In this chapter [12], to quantitatively evaluate the ordering of in-plane porous patterns, a new technique called angular orientation distribution (AOD), further developed from Hillebrand et al. [13] and Mátéfi-Tempfli et al. [14] is presented, in which triangles formed by three neighboring pore centers are colored according to their angular orientation. The self-ordering results computed by this technique on a series of porous patterns in anodic porous alumina fabricated under a wide range of oxalic acid (H2C2O4) electrolyte concentrations under different temperatures are compared with those results obtained by conventional ordering evaluation methods, such as the radial distribution function (RDF) [15] and angle distribution function (ADF) [13]. We will show that the present AOD method is more sensitive in quantifying the ordering of porous patterns. In this chapter, the anodic porous alumina samples are mainly used for judging the effectiveness of the present AOD method on evaluation of self-ordering qualities, and a systematic search of the optimal self-ordering conditions based on this powerful evaluation tool by considering all of the key influencing factors on self-ordering will be shown in detail in Chap. 7.

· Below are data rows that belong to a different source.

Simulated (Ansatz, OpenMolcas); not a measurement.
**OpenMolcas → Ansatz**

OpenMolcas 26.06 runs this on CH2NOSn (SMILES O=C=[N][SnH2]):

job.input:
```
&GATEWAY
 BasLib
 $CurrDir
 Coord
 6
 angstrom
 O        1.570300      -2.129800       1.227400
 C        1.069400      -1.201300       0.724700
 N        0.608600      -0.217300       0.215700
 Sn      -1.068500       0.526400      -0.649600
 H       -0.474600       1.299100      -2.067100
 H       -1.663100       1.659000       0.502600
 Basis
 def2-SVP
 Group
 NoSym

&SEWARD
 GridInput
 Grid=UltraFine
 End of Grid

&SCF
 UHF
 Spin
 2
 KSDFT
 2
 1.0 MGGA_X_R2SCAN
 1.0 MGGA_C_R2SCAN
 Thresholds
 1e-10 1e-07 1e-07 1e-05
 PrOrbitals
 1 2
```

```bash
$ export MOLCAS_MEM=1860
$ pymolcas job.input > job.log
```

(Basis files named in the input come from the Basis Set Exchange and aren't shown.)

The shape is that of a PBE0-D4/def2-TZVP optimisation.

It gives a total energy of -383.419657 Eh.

2 Quantitative Evaluation Methods for Porous Patterns in Anodic Porous Alumina

In order to quantitatively evaluate the ordering quality of different porous alumina patterns, the coordinates of the pore centers in each pattern were captured by the ImagJ software [16] as previously used by Hillebrand et al. [13]. Three analysis methods were used to quantify the pore ordering on the patterns.

2.1 Radial Distribution Function (RDF)

The two-dimensional (2-D) RDF was defined by Eq. (3.8) in Chap. 3, which is RDF = S pattern/[2πrN(dn(r)/dr)], where S pattern is the pattern’s area, r is the distance between the centers of any two pores in the pattern, N is the total number of pore pairs, and n(r) is the number of pore pairs in which the pores are separated by a distance ≤ r. The RDF gives the probability density of finding a neighbor pore distanced r away from any given pore in the pattern.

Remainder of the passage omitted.